Christmas 1941...A Homesick Sailor on Liberty....
In another fit of madness and arrogance and honoring the
agreement of the Japanese alliance, Adolf Hitler declared on December 11, 1941 that
Germany was at war with the United States.
Italy followed suit, and the U.S. Congress quickly replied in kind. The United States now faced global war on numerous
fronts after the attack on Pearl Harbor.
Bishop Holliman, b. 1919, of
Irondale, Alabama spent his first Christmas away from his large and close-knit
family by taking a day's leave from his Navy training station in Norfolk, Virginia
to visit the nation's capitol on December 25, 1941. Winston Churchill, then in Washington, D.C.

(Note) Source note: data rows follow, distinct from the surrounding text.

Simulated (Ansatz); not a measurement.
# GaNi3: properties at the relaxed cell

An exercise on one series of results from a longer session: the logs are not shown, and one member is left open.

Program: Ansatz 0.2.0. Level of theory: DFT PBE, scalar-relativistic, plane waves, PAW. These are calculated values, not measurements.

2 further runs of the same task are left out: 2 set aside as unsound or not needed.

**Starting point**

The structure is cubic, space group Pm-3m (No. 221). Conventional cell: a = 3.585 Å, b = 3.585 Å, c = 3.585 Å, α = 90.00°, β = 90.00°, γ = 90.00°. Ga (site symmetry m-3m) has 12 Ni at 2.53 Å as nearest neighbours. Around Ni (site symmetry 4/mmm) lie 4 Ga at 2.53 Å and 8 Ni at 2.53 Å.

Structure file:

spent Christmas with the Roosevelt's at the White House where planning for a
response to the Axis powers - Germany, Italy and Japan - continued for over a
month. Their planning would yield rich results in time, but that holiday season,
the Allied cause was reeling under the massed forces of Japan, Italy and Germany.
"I had been in boot camp since November 13, 1941. Ordinarily, basic training went on for 6 to 8 weeks but because of the war and, hence, the need to get men to ships and service stations as soon as possible, training was reduced to 4 or 6 weeks. Our platoon (305) disbanded before Christmas and we were assigned to K.P. duty on the base. My first liberty came on Christmas Eve, and I rode to Washington, D.C. I have forgotten how I got there back, but, believe me, for a little more than 24 hours, I forsook the Navy and turned my thoughts to things!
All telephone lines were busy. This was before direct dialing and one had to
go through the operator. She would
connect you with Charlotte, then Atlanta and finally, Birmingham. Sometimes you might get to Charlotte or
Atlanta. At times you would get an
immediate response 'all circuits are busy.' So you would try, try again. This contest might go on for hours, which on
this Christmas Eve it did. I was never
able to get through that night nor the next day." Bishop Holliman, 1991 Memoirs
Immediately
after the attack on Hawaii, Japanese forces launched a Pacific-wide offensive
of land, sea and air. Hong Kong,
Singapore, Guam and Wake Island were quickly conquered and subdued. Only in the Philippines, then a colony of the
United States, did the combined forces of the U.S. and the Philippine Army hold
off for four months the invasion of Japanese divisions. General Douglas MacArthur, commanding
joint colonial and regular U.S. Army troops, stalled the Japanese on the peninsula. of Bataan, north west of the capitol of
Manila.
Above, the General of the Army, George C.
Marshall, the right man at the right place during the War, reached out and
called to Washington, D.C. a former administrative aide to MacArthur, one newly
minted one-star General Dwight David Eisenhower. Eisenhower's job that December was to devise
a way to get supplies to the Philippines to keep MacArthur's forces
fighting. With the Japanese Navy and Air
Forces in charge of the South Pacific and with much of the U.S. battle fleet at
the bottom in Pearl Harbor, the task was impossible.Below, one star General Dwight D. Eisenhower, pictured as World War II began.
But Eisenhower's work ethic, management skills, organizational talents and cooperative, but firm attitude, caught Marshall's eye. The War would see much of General Eisenhower.
Next, more on that
Christmas of 1941 for an Alabama family....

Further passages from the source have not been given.